- The Washington Times - Wednesday, March 26, 2003

Two cities holy to Shi'ite Muslims stand squarely in the path of the U.S. advance to Baghdad.
There was fighting Monday near Karbala, regarded as second only to Mecca by Shi'ites, and Najaf.
"The eyes of all Muslims, especially Shi'ites, will be on these areas," said Frederick Denny, chairman of religious studies at the University of Colorado at Boulder. "This could be seen not only as the defense of one's nation, but as the defense of one's Islamic commitment."
U.S. troops are facing stiff resistance from Saddam Hussein's Republican Guard units in the area.
They also risk inflaming emotions of Shi'ites around the world if they are perceived as not respecting the religious significance of the two cities, Mr. Denny said.
Shi'ites are a minority within Islam.
They split from the majority Sunni sect over the issue of succession to the Prophet Muhammad, founder of Islam, who died in 632.

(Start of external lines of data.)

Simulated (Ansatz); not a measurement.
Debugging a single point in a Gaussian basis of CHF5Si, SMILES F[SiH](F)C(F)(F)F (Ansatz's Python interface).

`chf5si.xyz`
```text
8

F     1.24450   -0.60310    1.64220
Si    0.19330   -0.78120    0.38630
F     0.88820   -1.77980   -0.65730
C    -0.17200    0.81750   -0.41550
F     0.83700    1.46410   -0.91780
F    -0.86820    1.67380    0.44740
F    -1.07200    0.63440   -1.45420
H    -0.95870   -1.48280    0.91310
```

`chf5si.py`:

Shi'ites believe leadership of the faith should lie with descendants of Muhammad through his first cousin and son-in-law, Ali.
Sunnis saw no need for familial succession. They preferred a more representative approach to selecting leaders.
Ali's tomb and the world's largest Muslim cemetery are at Najaf.
Karbala was the site of the slaying of Ali's son, Husayn, in 680.
Supporters of the ruling Ummayad dynasty killed Husayn and his 71 backers, including his family, as he attempted to establish himself as the rightful leader of Islam. His severed head was later displayed in Damascus, Syria, home of the Ummayad regime.
Husayn's martyrdom helped Shi'ites emerge as a separate Muslim sect. Though nine in 10 of the world's Muslims are Sunni, Shi'ites dominate Iran and are a majority in Iraq, where they are ruled by Saddam's minority Sunni regime.
The massacre site is a pilgrimage destination for Shi'ites, or "Followers of Ali," from around the world.
"In the case of Najaf and Karbala, we need to be aware that this is sacred ground for millions of people," Mr. Denny said. "This is for the ages, not just for today."